I used to be a pretty terrible person and this used to be a pretty terrible blog.
Between 2007 or so and 2010 or so this web site had been associated with abrasiveness, weirdness and unapproachability, and in turn, so have I. I didn’t want to be anymore; I don’t want to be, today. There’s a lot more people out there who recognize me for who I am now than who I was back then, but there’s still some people who want this place to return in the way that it used to be. It’s going to return now, but it’s not going to be what it was. It simply cannot.
That was what ultimately what led me to close it down — I was tired of what it represented. I was tired of what I decided to represent through it. Because I’d grown up from it. I started this site as a self-loathing teenager who interacted with media primarily through self-loathing, and interacted with creation also through self-loathing. I interacted with people through this site through that lens of self-loathing. I still have a lot of self-loathing. But I don’t spread it around.
This blog used to be rather offensive. There were certainly a lot of acceptable targets of my blithe, shocking invective, but the result did not absolve the method. Over time I have changed a lot. Part of that change was due to greater interaction with people. In real life, sure; but particularly online. I was getting emails, I was big into twitter. People were coming to me to tell me that they did not like what I was writing, or that it hurt them. I thought, behind my former anonymity, that it was possible just to say whatever I wanted without a care. Now I care; I care a lot about what I say, and I care about how people read it.
I never really planned to bring this back in any way. It was dead to me.
It was nothing but its gimmick, and that gimmick was beneath me.
I’ve been going through a lot of radical changes in my life these past few months, and I don’t deal well with change. I’ve been working 5 days a week (sometimes six) to help support my family. I’ve moved to a new house in a place without the unlimited hardwired internet that I’ve been so used to. I’m on a data cap; and the data cap scares me. I’m very isolated. I used to be able to get online and spend hours and hours doing nothing without a care in the world. I have to care about every one of those megabytes now. I have to spend them on things that are the most precious to me. Because at some point they can run out, and I’ll be silenced.
From about 2013 to this year, I spent a lot of time on tumblr. Unfortunately, tumblr is horrific about data usage. One reload of a tumblr page could consume 25 megabytes of data. That doesn’t seem like much, but it means eight pageloads of tumblr is 1% of my monthly data cap. I can’t go on tumblr much anymore. I’m a nervous person — I have anxiety and stress problems out the wazoo. And I hate to think of what other things I could be doing with those eight pageloads of data. What more important things I could be doing than looking at gifs and vines.
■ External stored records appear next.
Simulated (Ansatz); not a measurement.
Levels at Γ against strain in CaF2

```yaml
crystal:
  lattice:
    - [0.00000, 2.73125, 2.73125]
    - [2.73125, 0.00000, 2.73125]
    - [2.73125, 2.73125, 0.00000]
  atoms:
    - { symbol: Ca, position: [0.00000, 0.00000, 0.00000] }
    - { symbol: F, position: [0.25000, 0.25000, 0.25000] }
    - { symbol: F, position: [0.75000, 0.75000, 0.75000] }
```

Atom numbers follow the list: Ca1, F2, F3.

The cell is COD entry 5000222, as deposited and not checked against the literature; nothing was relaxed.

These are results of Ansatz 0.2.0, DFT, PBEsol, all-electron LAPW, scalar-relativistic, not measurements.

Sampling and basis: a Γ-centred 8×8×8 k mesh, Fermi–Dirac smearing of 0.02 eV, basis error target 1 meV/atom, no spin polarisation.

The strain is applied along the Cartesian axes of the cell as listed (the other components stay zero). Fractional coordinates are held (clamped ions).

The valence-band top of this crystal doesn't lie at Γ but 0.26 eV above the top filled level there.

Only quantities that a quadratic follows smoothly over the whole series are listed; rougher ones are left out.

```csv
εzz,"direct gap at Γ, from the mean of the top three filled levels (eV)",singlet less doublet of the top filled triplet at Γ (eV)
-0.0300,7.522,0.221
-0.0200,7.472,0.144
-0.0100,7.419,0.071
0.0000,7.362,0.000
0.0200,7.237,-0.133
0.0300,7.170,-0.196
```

But the thing about tumblr is, I felt my words stuck there more. On twitter, I tweet, and there’s some comments here and there, maybe some favs, but it disappears into the ether. That scares me too. I have to constantly be on there in order to stick to people. It’s hard; and I LIKE twitter. I like tweeting, and I’ll keep doing it. But I need a place where I can leave something of myself behind that has more lasting impact, that can be found and touched for a long time.
I keep counting the bits and bytes. Someday they’ll run out; maybe I’m weak, but that frightens me. I’ve made so many attachments and done so much that has value to me on the internet. I don’t want to be locked away from it like that. And it’ll only be for a few days, maybe a week — if I can pay the bill, anyway.
But it’s still a lot. It’s a long time to be away from so much that I love.
Things are changing around me and I hate change a lot. It’s part of my condition.
There’s a strange comfort in this old dead blog, this blog that has my name on it.
I felt, increasingly, that it was time to confront this blog again. It was time to clean it up, and to make something of it. It was time to make something of WyattSalazar as a name that wasn’t just linked to shitting on things, being mad, and hollering at people. I won’t mince words; this was a gross-ass fucking blog once. It might as well have been a chan thread or something like that. I said all kinds of terrible shit here. I have apologized before, but I’ll apologize again. I’m sorry about this stupid blog; I’m sorry about all of the shouting and the bile.
If I was doing this shit now, that I was doing back then, there’d be a callout post on tumblr posted at the speed of light and nobody would give me the time of day again. I’m still surprised at how much I changed; I’m surprised I got a chance to change at all. Nowadays you don’t get many of those, or any at all, with good reason. I don’t know that I’d have given myself that chance back then either.
You probably don’t know what I’m talking about at all. That’s how hard I destroyed everything that was associated with that. But there’s people who remember, and I need them to know that shit’s different now. That’s part one; here’s part two. This blog will be a blog. It won’t be stories, because that’s what The Spirits of Eden is for. That’s for the Solstice War. This is for me. I’ll talk about things I’m doing, things I’m feeling, things I’m thinking. I’ll try to post frequently, but I’m kind of a shy person about sharing long-form thought. So I don’t know how frequently, or what I’ll share. I don’t know what the quality will be like.
I’m a person who suffers from depression and anxiety; so this site might be dark sometimes. I’m a nonbinary bisexual person (this’ll surprise a lot of people who were into this blog in its previous iteration) so this blog might be weird sometimes. I’m into a lot of nerd shit, and I take it definitely too seriously and read too much into it. I have a huge imagination. I write. And I like to think that I care a lot about people. So in short, it’s a new vibe here. Radically different.
So, it’s an experiment, right now. I’m so hard on myself I don’t even let myself post minutia without scrutiny; I’m gonna try to be better about that. About posting what I feel, even if it’s incomplete; talking about things I enjoy, even if they’re embarrassing; and sharing my opinions, even if they’re disagreed with.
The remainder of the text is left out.